How to Write a Great Song – You must learn this above all else!
What is the number one thing that you need to know in order to make it in the music industry?
It’s the thing that the greatest artists all know and it’s the one thing that all record company A&R guys and managers are actually really looking for – no matter what other bullshit they might feed you.
Imagine what you can do for your career when you actually face up to this fact and this challenge.
And it’s simple. You must learn how to write a great song and also learn how to identify it when you’ve done it. Simple, but I’m afraid it’s not easy.
This is an edited version of one of the 10 Key Steps that we talk about in the guide that you can get from us by signing up over there on the sidebar at the right.
I decided to cut it down and use it as our second post as it is the most essential piece of advice you will ever get about how to make it as a recording and performing artist. Period!
This is the golden rule. Make no bones about it – without this you may as well pack it in now and go and do something much more sensible.
I’m really just handing on two of the greatest pieces of advice that I was ever given in this industry about songs:
(i) All the greatest songs are either basically ‘I Love You’ or ‘I Hate You / Don’t Need You / Am Better Off Without You’ etc; and
(ii) There are very, very, very few great songs and most bands / acts / artists only have one, or a handful, and that can sustain them for a career.
These are two pretty strong but simple, perhaps even obvious, statements but they need clarification and a pinch of salt for all their brilliance.

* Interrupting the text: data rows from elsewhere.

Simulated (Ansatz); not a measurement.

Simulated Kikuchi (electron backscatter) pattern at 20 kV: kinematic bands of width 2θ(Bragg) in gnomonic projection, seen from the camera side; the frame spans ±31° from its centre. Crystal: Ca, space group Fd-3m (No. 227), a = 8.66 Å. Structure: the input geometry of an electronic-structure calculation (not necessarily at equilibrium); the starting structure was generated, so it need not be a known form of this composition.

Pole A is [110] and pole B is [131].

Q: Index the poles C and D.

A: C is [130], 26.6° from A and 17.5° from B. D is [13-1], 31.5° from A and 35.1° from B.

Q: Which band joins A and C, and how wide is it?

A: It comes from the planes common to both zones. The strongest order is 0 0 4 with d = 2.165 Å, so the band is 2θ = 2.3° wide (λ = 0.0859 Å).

On the first point, if you look at your national music chart I guarantee that more than half the Top 40 or 20 or Hot 100 or whatever you have where you live, will be essentially conforming to that ‘I love you / I hate you’ paradigm. If you include general self-empowerment, I’ll bet its more like two-thirds. Not all of them will have an obvious title containing ‘love’ or ‘hate’ words but the basic lyrical theme will be on that topic.
In most cases, great songs are about raw human emotion.
On the second point, look at a career band once they have made four or five albums, and you are likely going to see something around 50 to 75 songs that they have recorded and released. How many of them are poor, how many are average, how many are good, how many are very good and how many are truly great? The answer is, not many, a handful.
It’s such a hard thing to define, but being truly great must mean that it’s a song that emotionally connects, moves you on a basic level and is so hooky that it’s in your head all day long. You know when you hear one, but they are hard to capture, hard to define, and crucially, really bloody hard to write!
But you know from your own experience that it really can take just one great song to break a band or act, and one per album from then on is enough to sustain the career momentum. If that is backed up with a bunch of very good songs, then even better. We all know of bands that seemed to go on and on for years with mediocre material after one huge smash.
Don’t set out at the start of your musical journey trying to write a hit song. You need to do some practice and it’s going to take time. What people forget is that songwriting is a craft.
Like any craft, experience and learning are key. You should study hit songs and try to take them apart and see why they emotionally touch you and why they work. You should try and identify the tricks of the trade. And then, later, you should set the toolkit that you have built to work at writing great songs.
I’m afraid I can’t teach you how to do it though! Sorry, I’ve been behind the scenes in the Music Industry, not out there being creative. There is good advice out there, but what I would hope you’d take in from this post is that you need to learn and perfect the skill.
I do know that for most songwriters I have worked with, they let the melody come first and let it dictate the flow of the lyrics. A melody isn’t good enough if you can’t easily remember it. Simplicity is a key part of their toolkit too. All too often a great talent fails because they over complicate a song and ruining it. K.I.S.S – Keep It Simple Stupid!
One last thing. Don’t think that a song has to be the way you first came up with it – there is always room for improvement. Smokey Robinson, not content with having written ‘My Guy’ for Mary Wells (fulfilling the golden rule above – unconditional love from a female perspective), then went a year later and wrote the flip version of that for the Temptations – ‘My Girl’. But, so the story goes, he and Ronald White knocked the song out in an hour or two and played it to Berry Gordy at Motown convinced that it was a hit.
He wasn’t impressed and they had to go away, rewrite and re-pitch it at least three more times, spending 50 hours plus on it before he agreed. They changed notes around, moved lines from the bridge to the intro, honed lyrics etc. Maybe it’s a myth, maybe it’s all true, but the lesson is clear. Keep honing a song until you know it’s a smash.